The USS IWO JIMA (LHD 7), the U.S. Navy's and Marine Corps' newest large-deck amphibious assault ship, left the Pensacola Naval Air Station for her homeport in Norfolk, Va., following commissioning ceremonies here June 30. The new ship, produced in Pascagoula, Miss., by Ingalls Shipbuilding, a Northrop Grumman company, will become the newest member of Amphibious Group Two.
"With a crew of about 1,000 sailors keeping order and helping our allies, this will be the best the United States of America has to offer," Gen. Michael J. Williams, USMC, assistant commandant of the Marine Corps, said of the USS IWO JIMA.
"The photograph of the Marines raising the flag at Suribachi has become the icon of the United States Marine Corps
. This ship also represents the courage of those Marines, and there will be a time when the Marines aboard this ship will go into combat again. We don't know where, and we don't know when, we just know we need to be ready. The ability, flexibility and fast reaction to war, makes the Marines the perfect choice for this ship."
Secretary of the Navy Gordon England placed the USS IWO JIMA in commission for the U.S. Atlantic Fleet duty, saying, "Today, we pay homage to the courage, sacrifice and uncommon valor for those who fought for freedom in World War II and kept it on the sands of Iwo Jima. We also honor the men and women who will sail this great ship while continuing this fight for freedom. I would like to thank and congratulate the Ingalls supervisor of shipbuilding, Pascagoula team, for a job well done in building this fine vessel."
U.S. Rep. Joe Scarborough of Florida's First Congressional District noted, "In the mid 1980's, America talked about building a 600-ship Navy. We were committed to making our strong Navy even stronger," said Rep. Scarborough. "Today, some speak of reducing our Navy to a 300-ship fleet. If we want to continue sending our number one export across the world -- which is freedom -- we must reverse that trend. We need to build more ships and we need to export freedom across the globe. Today, the men and women of IWO JIMA will begin to do just that."
Rear Adm. Dennis G. Morral, USN, program executive officer, Expeditionary Warfare, said, "A lot will be said today about the heroes of Iwo Jima, but I'd like to commend some of the present day heroes, like the men and women who build these complex warships. I have been fortunate enough to witness Ingalls Shipbuilding producing
these ships for over 15 years, and I'm amazed and thoroughly impressed at their work. Nobody does it better."

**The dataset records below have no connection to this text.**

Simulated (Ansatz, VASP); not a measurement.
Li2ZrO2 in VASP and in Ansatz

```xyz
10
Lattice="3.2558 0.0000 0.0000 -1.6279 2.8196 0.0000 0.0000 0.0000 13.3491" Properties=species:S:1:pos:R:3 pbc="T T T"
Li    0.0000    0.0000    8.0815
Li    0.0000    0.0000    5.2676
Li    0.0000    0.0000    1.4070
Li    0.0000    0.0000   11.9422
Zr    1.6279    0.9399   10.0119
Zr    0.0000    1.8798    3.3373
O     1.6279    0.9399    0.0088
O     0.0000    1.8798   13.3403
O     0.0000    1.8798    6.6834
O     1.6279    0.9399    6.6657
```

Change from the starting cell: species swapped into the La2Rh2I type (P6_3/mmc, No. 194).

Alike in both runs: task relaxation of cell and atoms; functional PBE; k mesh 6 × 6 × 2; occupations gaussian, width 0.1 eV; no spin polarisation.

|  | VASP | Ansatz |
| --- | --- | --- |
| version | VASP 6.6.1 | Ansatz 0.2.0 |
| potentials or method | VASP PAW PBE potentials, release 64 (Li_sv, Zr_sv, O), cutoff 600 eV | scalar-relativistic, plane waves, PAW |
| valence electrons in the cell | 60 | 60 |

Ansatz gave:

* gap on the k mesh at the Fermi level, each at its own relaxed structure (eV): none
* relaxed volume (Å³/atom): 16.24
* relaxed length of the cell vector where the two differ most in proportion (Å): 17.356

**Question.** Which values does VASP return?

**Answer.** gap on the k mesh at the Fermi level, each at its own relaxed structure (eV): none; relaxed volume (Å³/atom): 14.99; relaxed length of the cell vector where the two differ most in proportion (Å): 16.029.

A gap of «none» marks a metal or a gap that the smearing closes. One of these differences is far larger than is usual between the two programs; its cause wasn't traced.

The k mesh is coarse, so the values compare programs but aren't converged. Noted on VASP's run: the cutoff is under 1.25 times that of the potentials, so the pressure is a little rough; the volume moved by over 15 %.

Capt. John T. Nawrocki, USN, a native of Ambridge, Pa., and a 1975 graduate of the U.S. Naval Academy, assumed command of the new vessel, offering "special recognition to the Northrop Grumman Ingalls team that helps keep our Navy vibrant and modern ... they are master shipbuilders. The success of this government-industry team is manifested in the on-time delivery of this ship. IWO JIMA's entry into the fleet represents the very best cooperation of both the civilian and military components of our armed forces." Other commissioning participants included Vice Adm. Alfred G. Harms Jr., USN, chief of Naval Education and Training; Rear Adm. John B. Foley III, USN, commander, Naval Surface Force, U.S. Atlantic Fleet; Major Gen. William A Whitlow, USMC, director, Expeditionary Warfare, Office of the Chief of Naval Operations; Rear Adm. James K. Moran, USN, commander, Amphibious Group Two; and Capt. Philip N. Johnson, USN, Supervisor of Shipbuilding, Conversion & Repair, Pascagoula.
The 40,500-ton LHD 7, second in size only to the Navy's aircraft carriers, is designed to lay off a troubled area of the world, and insert its 2,000- member Marine Expeditionary Unit ashore by helicopters and 40 miles per hour hover craft.